So You Want To Be A Waiter

The best book on waiting tables that you have never read – yet

Daily Archives: October 30, 2009

Your waiter could be a lawyer

So remember, not only can you be served by your waiter, you could be served by your waiter.

http://www.abajournal.com/news/tales_of_deferred_associates_your_waiter_could_be_a_lawyer

Where are the snarky Top Chef posts?

I know that some of you have been overwhelmed with grief over the screeching halt to my awesomely awesome and semi-acclaimed recaps of this season’s Top Chef episodes. It’s a long and torturous story of benign neglect, natural selection, Mother Nature’s revenge, and a horrible sense of ennui.

Well, basically what happened was we had a huge storm two (now three) episodes ago that overwhelmed my Dish Network satellite dish. I came home to find that nothing had been recorded due to some pretty nasty weather. So I had to wait a few days before it was re-broadcast. I got that recording and started my recap. This was a day or two before the “Restaurant Wars” episode was aired. I got about a third of the way through when I watched last week’s episode and got sort of tied up in that one. Then, stupid me almost reflexively erased the last episode at the end of the show, something I did almost out of habit, as I seem to always be less than 10 hours from being maxed out on my available storage.

In any case, now we have yet ANOTHER episode unaccounted for.

I seem to have lost the plot, as our British friends would say (they might also say that it’s all gone pear shaped, but that’s a different kettle of fruit).

I have the partial recap from three weeks ago, but it’s still up in the air as to whether I’m going to finish it. I have all three episodes saved for review purposes, but I’m not sure that I can recapture the lightning in a bottle of the early recaps. Perhaps I should consult the metaphor judges to see if I’ve exceeded the recommended daily requirement of poorly constructed metaphors.

So, bear with me. If I find a flood of pitchfork-raised posts demanding that I put my two cents worth in, I might be persuaded to do my duty and provide the commentary that you are all lusting for.

Failing that, I might just raise my glass to the finalists.

I can sum up the last episode in one word though – hubris.

Gotta love you some hubris, that’s for sure.

Top 100 things that a guest should try to avoid doing

This is a list of things that a guest should consider not doing (in no particular order). Note that these aren’t intended as absolutes – there are always exceptions to the rule depending on the type of restaurant that you are patronizing or special circumstances. Here are the first 25. Who knows? I might not even make to 100 because I’ll try not to be too petty.

1. Don’t make multiple reservations at multiple restaurants for the same night just so you guarantee yourself a table somewhere. I don’t care if it’s Valentine’s Day. If you absolutely must do this because you don’t know your fellow guests’ preferences, at least have the courtesy to call the losing restaurants to cancel your reservations.

2. Don’t lie about having made a reservation. Man up and accept the consequences. Even if you’re a woman.
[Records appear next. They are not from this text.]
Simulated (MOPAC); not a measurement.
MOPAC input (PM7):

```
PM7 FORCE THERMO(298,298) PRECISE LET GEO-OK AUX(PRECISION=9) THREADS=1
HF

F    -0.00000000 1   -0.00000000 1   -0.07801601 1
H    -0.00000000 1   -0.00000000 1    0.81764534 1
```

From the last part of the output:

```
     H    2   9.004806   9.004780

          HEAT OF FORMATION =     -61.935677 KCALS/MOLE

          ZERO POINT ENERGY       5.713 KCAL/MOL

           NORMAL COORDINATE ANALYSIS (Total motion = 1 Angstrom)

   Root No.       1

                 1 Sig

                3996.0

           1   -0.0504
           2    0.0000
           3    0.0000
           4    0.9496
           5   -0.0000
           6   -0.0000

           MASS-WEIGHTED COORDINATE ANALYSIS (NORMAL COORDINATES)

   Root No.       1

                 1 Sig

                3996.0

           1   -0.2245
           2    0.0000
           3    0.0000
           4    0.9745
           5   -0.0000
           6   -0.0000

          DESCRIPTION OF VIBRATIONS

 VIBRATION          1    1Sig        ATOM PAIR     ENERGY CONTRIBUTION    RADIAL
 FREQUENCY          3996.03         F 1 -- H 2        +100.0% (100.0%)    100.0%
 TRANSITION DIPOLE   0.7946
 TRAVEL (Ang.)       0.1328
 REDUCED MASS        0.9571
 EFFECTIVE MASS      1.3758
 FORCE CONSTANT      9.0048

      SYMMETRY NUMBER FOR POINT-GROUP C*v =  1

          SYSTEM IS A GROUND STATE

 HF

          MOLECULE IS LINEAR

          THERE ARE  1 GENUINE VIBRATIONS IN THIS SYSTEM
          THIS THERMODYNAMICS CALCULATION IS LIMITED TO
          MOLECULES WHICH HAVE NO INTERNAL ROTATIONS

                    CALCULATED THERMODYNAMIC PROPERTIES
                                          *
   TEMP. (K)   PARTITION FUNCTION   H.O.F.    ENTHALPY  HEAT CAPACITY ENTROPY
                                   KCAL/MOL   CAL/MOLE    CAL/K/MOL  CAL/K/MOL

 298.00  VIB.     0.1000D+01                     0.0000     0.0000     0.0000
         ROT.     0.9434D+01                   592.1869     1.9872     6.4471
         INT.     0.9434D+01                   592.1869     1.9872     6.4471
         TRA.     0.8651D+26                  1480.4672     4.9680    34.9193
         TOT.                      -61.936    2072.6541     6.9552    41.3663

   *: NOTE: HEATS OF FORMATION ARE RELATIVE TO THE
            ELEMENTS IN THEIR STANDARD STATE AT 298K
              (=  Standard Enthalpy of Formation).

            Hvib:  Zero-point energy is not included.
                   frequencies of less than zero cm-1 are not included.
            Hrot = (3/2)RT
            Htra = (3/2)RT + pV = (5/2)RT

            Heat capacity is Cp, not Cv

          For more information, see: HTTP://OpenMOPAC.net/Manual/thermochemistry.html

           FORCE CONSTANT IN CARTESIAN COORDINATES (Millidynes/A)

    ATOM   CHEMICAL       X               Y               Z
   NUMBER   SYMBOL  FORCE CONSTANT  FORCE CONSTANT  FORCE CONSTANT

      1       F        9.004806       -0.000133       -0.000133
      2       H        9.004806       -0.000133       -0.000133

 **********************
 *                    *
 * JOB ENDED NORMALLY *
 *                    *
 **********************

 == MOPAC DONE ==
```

3.  Don’t demand a different table than the one that you have been assigned. You are free to ask politely if you can be moved, but keep in mind that there might be a very good reason why you are being seated where you are. If you are moved, keep in mind that your service might very well suffer, but it’s not spite – you might have just caused a waiter to be triple-seated.

4. Leave your cell phone on vibrate for the first 10 minutes after you’re sat and avoid the temptation to answer it (unless your wife is about to give birth or something). If you violate this, I’m likely to let you sit drinkless and uninformed about the specials until you deign to give me your undivided attention.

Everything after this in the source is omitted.